Robert Browning is, one of the two leading Victorian poet. Although Browning did not invent the dramatic monologue, he expanded its possibilities for serious psychological and philosophical expression, and he will always be considered a master of the dramatic poem. In this paper we try to focus on the Robert browning work of "my last duchess" and " Porphyria's Lover" and compare his work.
Robert Browning
Introduction
From the perspective of the present, Browning claims a place of first importance as a proto-modernist, a writer who anticipated some of the major developments in art and literature occurring at the beginning of the twentieth century. His use of the dramatic monologue anticipated and to a degree influenced the limited and unreliable narration of such masterpieces of modernism as Joseph Conrad's Heart of Darkness (1902) and Ford Madox Ford's The Good Soldier (1915). His conception of relativistic and fragmented worlds in which a character is not at home anticipated the vision of T. S. Eliot's The Waste Land (1922). His sense of character, defined by the conflict between social roles and internal impulses held in a sometimes unstable equilibrium, was confirmed by modern psychology. Browning is most interesting when seen not as a Victorian sage but as a forerunner of modernism.
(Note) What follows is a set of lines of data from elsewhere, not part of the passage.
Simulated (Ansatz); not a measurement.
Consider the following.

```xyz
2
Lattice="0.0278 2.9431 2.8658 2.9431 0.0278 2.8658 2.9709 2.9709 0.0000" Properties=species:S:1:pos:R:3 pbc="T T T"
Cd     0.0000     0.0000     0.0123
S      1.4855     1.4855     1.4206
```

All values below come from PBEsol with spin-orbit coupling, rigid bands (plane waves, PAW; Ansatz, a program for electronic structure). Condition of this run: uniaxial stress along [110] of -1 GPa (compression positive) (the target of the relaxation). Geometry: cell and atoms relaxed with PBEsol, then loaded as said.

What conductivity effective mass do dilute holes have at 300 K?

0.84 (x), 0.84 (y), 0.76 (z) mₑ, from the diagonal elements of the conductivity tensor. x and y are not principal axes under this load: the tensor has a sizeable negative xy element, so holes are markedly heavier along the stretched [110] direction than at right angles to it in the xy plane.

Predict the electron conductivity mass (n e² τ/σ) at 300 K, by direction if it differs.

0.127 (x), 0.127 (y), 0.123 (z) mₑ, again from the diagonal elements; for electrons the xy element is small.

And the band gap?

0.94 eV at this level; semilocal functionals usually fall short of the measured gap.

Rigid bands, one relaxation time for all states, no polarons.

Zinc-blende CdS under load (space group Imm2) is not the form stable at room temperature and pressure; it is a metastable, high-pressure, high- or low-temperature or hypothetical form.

Robert browning works Comparison of "my last duchess" and "Porphyria's Lover"
Porphyria's Lover
Browning's forte and his principal formal strategy in this early poem is a monologue through which an unaware speaker reveals character disorders. It is the speaker's diction and syntax as he reports his perceptions and inferences that reveal his moral character. The first four lines are simple, flat, four-measure statements, end-stopped and regular in meter until the spondee of line 5, “heart fit.” After the speaker's personification of the wind, which suggests his own helplessness and suppressed emotions, the ambiguous grammar of the emphatic spondee suggests both a heart ready to break and a heart that is having a fit. Lines 6-15, which describe Porphyria's movements, are correspondingly more fluid, with enjambment and midline clause breaks.
The effect is a contrast between Porphyria's action and the speaker's unmoving passivity. Lines 15-30 show the speaker overcome by Porphyria's presence. He has lost even the weak “I” of line 5 and has become so dissociated from himself that he reports his inability to reply to Porphyria's call as “no voice” being heard, as though he is outside himself listening.
The word “displaced” (line 18) suggests the displacement of the speaker's center of being, a kind of moral paralysis. This self-alienation continues with the speaker's sense that Porphyria is the one who moves his arm and head. The word “stooping” (line 19) is, again, grammatically ambiguous, this time as a dangling modifier, since the speaker, not Porphyria, is the one who must bend over to reach her shoulder (line 31 shows that he is the one who must look upward). Lines 22-25 seem to indicate the speaker's judgment more than Porphyria's “murmuring,” as they continue his merging, or confusing, of their identities (John, 380).